Monday, October 25, 2021

One of Our Aircraft is Missing [dirs. Powell and Pressburger]

While not the first collaboration between the great team of Michael Powell and Emeric Pressburger, One of Our Aircraft is Missing (OOOAIM) was the first official production of their brainchild The Archers, in which they took a joint writer-producer-director credit. So it is an important element of film history. Lucky then it's an entertaining film too, especially interesting to fans of old-school war dramas (of course, OOOAIM wouldn't have been old-school but quite cutting edge in 1942 when it was released).

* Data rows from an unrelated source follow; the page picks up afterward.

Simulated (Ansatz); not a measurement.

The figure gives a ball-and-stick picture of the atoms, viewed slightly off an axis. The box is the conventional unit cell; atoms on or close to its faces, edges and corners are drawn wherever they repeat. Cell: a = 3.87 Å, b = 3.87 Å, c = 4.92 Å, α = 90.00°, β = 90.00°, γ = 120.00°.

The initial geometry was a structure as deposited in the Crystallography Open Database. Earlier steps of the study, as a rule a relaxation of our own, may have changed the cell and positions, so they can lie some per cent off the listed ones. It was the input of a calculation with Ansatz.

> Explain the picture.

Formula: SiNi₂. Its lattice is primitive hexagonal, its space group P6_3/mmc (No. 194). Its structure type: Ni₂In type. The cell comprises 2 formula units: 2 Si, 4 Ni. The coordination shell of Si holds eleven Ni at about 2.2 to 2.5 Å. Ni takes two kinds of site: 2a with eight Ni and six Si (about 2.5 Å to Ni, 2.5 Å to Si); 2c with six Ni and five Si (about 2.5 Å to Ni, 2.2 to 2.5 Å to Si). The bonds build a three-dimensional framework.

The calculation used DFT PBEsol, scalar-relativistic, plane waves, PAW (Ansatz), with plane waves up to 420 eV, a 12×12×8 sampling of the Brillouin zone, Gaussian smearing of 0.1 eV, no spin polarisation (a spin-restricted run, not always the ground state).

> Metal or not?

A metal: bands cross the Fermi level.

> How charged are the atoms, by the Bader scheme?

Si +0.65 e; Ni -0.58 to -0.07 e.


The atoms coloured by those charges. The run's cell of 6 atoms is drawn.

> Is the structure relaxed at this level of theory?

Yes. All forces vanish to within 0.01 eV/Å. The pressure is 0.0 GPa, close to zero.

The film deals with a British bombing mission over Stuttgart that goes awry when the plane is hit by retaliatory fire and the 6-man crew are forced to bail out in their parachutes. They drift into a neighboring region of The Netherlands. The danger is far from over because this is still Nazi-occupied territory. They must rely on the patriotism of the native Dutch people and their resentment of the Nazi invaders to reach back home. The rest of the film is an episodic narrative where they are passed from one group of locals to another, all coming together to aid the Brits who they hope will ultimately help in eliminating the Nazi tyranny. It is a little piecemeal but the brisk pacing does not leave much time to reflect.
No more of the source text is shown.